A forward look back

I was going to leave the whole mess in the Gulf alone this week. What else can be said, really, about this raging hemorrhage? Besides the fact that, if this puncture wound in Gaia’s colon continues to bleed out for another couple of months, it will become a bigger story than September 11.

Then, by chance, I happened upon an article on the subject of deep water oil drilling in the March 22 Newsweek, just one month before the Deepwater Horizon disaster. In this piece, there are some observations worth revisiting. First off, the article points out that all this new work is taking place in “the deepwater Gulf of Mexico, where the ocean floor is 8,000 feet down and covered in a heavy layer of muck. Below that is an ancient salt bed several miles thick, and hidden under that, trapped tens of thousands feet down, there’s oil. Billions and billions of barrels of it” (italics mine). This is what people mean when they talk about “the end of cheap oil,” that to get to the good stuff, it now involves more and more labor, more and more time, and more and more money, all fired up on a truly enormous scale.

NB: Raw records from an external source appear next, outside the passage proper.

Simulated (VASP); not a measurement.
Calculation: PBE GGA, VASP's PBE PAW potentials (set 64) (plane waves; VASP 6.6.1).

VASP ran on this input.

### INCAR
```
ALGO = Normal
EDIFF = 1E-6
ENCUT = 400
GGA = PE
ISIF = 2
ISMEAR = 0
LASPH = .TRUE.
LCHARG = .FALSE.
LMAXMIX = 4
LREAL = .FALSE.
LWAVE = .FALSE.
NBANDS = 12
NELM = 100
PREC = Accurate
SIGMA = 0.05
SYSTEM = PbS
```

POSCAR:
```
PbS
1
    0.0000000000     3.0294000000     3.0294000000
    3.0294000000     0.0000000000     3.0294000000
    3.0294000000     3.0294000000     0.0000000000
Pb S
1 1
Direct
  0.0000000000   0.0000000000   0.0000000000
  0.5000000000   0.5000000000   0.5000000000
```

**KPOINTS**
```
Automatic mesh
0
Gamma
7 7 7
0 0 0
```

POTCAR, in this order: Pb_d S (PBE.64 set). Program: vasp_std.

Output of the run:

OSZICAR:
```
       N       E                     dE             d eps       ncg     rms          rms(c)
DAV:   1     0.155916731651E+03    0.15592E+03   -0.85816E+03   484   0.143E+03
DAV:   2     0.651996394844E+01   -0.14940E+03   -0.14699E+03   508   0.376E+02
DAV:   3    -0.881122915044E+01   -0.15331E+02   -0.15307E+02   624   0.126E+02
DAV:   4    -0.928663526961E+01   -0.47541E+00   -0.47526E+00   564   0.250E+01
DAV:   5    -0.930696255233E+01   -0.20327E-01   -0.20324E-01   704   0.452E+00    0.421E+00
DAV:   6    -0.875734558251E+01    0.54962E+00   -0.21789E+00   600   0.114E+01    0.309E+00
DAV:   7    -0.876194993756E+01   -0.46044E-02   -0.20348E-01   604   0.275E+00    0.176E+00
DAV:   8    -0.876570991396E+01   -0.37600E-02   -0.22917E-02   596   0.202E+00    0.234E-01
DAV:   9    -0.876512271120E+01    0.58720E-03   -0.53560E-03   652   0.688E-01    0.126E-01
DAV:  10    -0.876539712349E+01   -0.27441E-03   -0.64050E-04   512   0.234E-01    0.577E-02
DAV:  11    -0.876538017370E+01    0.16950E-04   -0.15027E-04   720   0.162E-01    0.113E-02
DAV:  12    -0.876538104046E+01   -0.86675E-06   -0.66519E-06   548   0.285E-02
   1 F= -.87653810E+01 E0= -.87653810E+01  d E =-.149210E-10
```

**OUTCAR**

It’s not getting any easier. “Next year, a handful of new deepwater projects are scheduled to come online … ultra deepwater projects to extract oil from more than 7,000 feet of water and 40,000 feet of earth,” the magazine reported. Hope somebody makes sure the emergency blowout preventers are working on those babies. Or even that there are emergency blowout preventers.

The token quote from the environmental community proved to be downright clairvoyant. Felicia Marcus, western director of the National Resources Defense Council, in talking about the expanding numbers of deepwater rigs in the Gulf, said, “[Y]ou’re going to have spills. Marine life and coastal communities will be impacted, so we have to start asking ourselves if it’s worth it.” Slightly understated, as it turns out, but basically spot on.

Then, there’s this—“In a December ’09 Rasmussen poll, 68 percent of Americans supported offshore drilling in domestic waters.” I don’t doubt those numbers. But obviously, it would be interesting for Rasmussen to go back and revisit the topic. One suspects that 68 percent figure may have taken a tad bit of a hit in the last couple months.

At this point in the story, the 800-pound gorilla in the room is the other shoe. As in, when is that big greasy sucker gonna drop? We know this blowout is bad, really bad, but nobody yet has a clue as to how horribly awful it may all become. I just have this scary notion that by September, there’s a real chance an unexpected and heretofore unimaginable nightmare of unprecedented proportions will finally make itself known. And it ain’t gonna be pleasant.